The following is a scenario based on real events. Any names have been changed to avoid embarrassment and grammar-shaming.
My friend, Ann, drives a van. Ann drives a tan van, and she’s married to Stan, but this story isn’t about him. It’s about Ann and her tan van. One day, Ann’s tan van was uncommonly tawny in its hue because, you see, it was dirty. “My van needs washed,” surmised Ann.
As soon as Ann said this, my ears felt as if they were going to explode. I resisted the urge to correct her, because we were with a group of people, and I try to avoid correcting people’s grammar in public.
If Prince Hamlet wondered “To be, or not to be, that is the question,” then my question is: what happened to ‘to be’? You see, Ann’s tan van needed to be washed. It didn’t “need washed,” as she declared. In this case, “washed” is what’s considered a passive participle, and it requires the infinitive phrase “to be” in order to pass grammar muster.
I know this omission of “to be” doesn’t only happen in Indiana; this may very well be a Midwestern grammar faux pas. I’m interested to see if readers from outside the Midwest hear this ear-splitting construction. If not, send me an email with your regional grammar issue.
Besides “need,” I’ve also heard this phraseology used with the words “want” and “like.” For instance: My pet bear wants scratched. My son likes fed multiple times per day. As I type this, my word processor’s squiggly red line is having a field day. My pet bear wants to be scratched. My son likes to be fed multiple times per day.
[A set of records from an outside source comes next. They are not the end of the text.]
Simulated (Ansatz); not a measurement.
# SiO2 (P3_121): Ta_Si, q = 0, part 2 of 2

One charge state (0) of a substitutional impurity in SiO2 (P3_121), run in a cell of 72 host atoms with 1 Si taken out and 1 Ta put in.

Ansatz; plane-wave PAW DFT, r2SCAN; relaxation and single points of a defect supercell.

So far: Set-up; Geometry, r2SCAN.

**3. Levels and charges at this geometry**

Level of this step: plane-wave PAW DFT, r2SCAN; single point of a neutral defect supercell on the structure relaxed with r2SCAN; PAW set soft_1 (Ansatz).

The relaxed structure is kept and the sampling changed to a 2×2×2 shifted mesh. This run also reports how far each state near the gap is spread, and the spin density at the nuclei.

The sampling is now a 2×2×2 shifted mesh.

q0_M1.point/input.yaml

I’m not sure what caused the omission of “to be.” Maybe high school students don’t appreciate being forced to read Shakespeare in their English classes, so they’ve begun a rebellion and have answered Prince Hamlet with a resounding “not to be.”
When Shakespeare wrote his plays, he wrote many of his jokes for the broadest audience possible. Now his stuff is considered “classic” and “timeless.” Perhaps there’s hope for my writing to stand the test of time after all. Of course, much of it still needs to be edited.